Friday, November 27, 2009

Turkey and earthquakes

The North Anatolian Fault in Turkey bears many resemblances to the San Andreas Fault. Both are similar in length, and have motion that is horizontal and right lateral, which means as you look across the fault, the side opposite moves to the right. (Believe me, this is true regardless of which side you stand on.) And, both pass through major population centers, Istanbul being at risk from the NAF. Just another place in the world where plates are jostling up against one another.

 Source: USGS

The graphic below is very cool, integrating lots of information about the geography and historical movement on this fault.  Edward Tufte would be pleased.

The Istanbul area seems overdue for some slip!

The World Bank (a group whose development policies and choice of directors I don't always agree with) has a nice high quality video (along with a number of others) on its YouTube channel, about the seismic retrofitting of buildings in this historic city.


What, you thought this was going to be about Thanksgiving?

Sunday, November 22, 2009

Seismograph mashups of the future?

Researchers at Cal Tech enlist public to help them measure earthquakes `block-by-block'
By Emma Gallegos, Staff Writer
Whittier Daily News
Posted: 11/22/2009 06:02:20 AM PST

PASADENA - Researchers at Caltech who study earthquakes want to enlist Southern Californians with cell phones or computers to help them measure strong jolts in the region.

A couple of years ago, the researchers noticed that accelerators - small devices that measure motion - were becoming common, and now they're practically a standard part of Macintosh laptops and touch-screen cell phones.

That's when it clicked that the accelerometers might help them with their research.

"Lightbulbs went on in people's heads - there's seismometers all over the place," said Tom Heaton, director of the Earthquake Engineering Research Laboratory at Caltech.

This summer the group of professors and students received a grant from the National Science Foundation to create a program that could use the data from thousands - if not millions - of accelerometers to give seismic experts a better picture of earthquakes and the faults that cause them.

Right now there are about 200 high-quality seismic stations throughout Southern California. There's one at the U.S. Geological Survey on the Caltech campus, but the next one is in Glendale.

That doesn't cut it for researchers, who would like to be able to get a block-by-block portrait of what happens when an earthquake strikes but can't afford to pay the $15,000 it costs to pay for and maintain these seismic stations.

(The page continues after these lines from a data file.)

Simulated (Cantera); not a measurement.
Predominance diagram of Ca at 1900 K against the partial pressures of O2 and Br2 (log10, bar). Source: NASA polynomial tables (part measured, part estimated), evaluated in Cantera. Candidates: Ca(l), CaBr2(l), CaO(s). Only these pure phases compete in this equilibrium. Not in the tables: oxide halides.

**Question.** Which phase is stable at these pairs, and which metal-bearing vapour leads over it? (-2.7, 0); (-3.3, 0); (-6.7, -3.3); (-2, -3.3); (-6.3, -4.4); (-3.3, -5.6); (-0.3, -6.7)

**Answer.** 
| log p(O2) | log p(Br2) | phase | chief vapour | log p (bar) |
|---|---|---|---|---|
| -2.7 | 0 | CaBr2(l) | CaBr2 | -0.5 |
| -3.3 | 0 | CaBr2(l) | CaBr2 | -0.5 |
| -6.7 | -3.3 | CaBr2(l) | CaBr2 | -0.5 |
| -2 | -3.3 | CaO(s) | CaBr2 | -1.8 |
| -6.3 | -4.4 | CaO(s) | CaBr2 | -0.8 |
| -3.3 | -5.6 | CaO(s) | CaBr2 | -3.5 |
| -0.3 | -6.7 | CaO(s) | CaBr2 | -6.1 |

"Instead of a small number of high-quality instruments, we'd rather (have) a
larger number of lesser-quality instruments, trading quality for quantity," said Robert Clayton, a Caltech professor in the seismological lab.

The accelerometers could not only help measure quakes block by block but also floor by floor, said civil engineering Professor Monica Kohler. She's interested in the way the data could help civil engineers understand how buildings move and sway when a quake hits.

There are a couple buildings that have seismometers installed, but they tend to be costly and intrusive, she said.

"It's become obvious that this is a very easy way to start putting sensors and getting building motions up potentially every floor of a high-rise building," Kohler said.

The accelerometers aren't as sensitive as pricey seismic stations, but industry demands have brought the costs of some down to $50 to $100.

The researchers already have a working model that transforms the same technology that deploys air bags in cars and makes the Nintendo Wii remote possible to measure strong quakes.

The test accelerometers aren't much larger than a quarter, and they can attach to laptops via a USB port. When you bang on the table where these laptops are sitting, a red spot appears on a Google map showing the "epicenter" of the quake centered on the Caltech campus.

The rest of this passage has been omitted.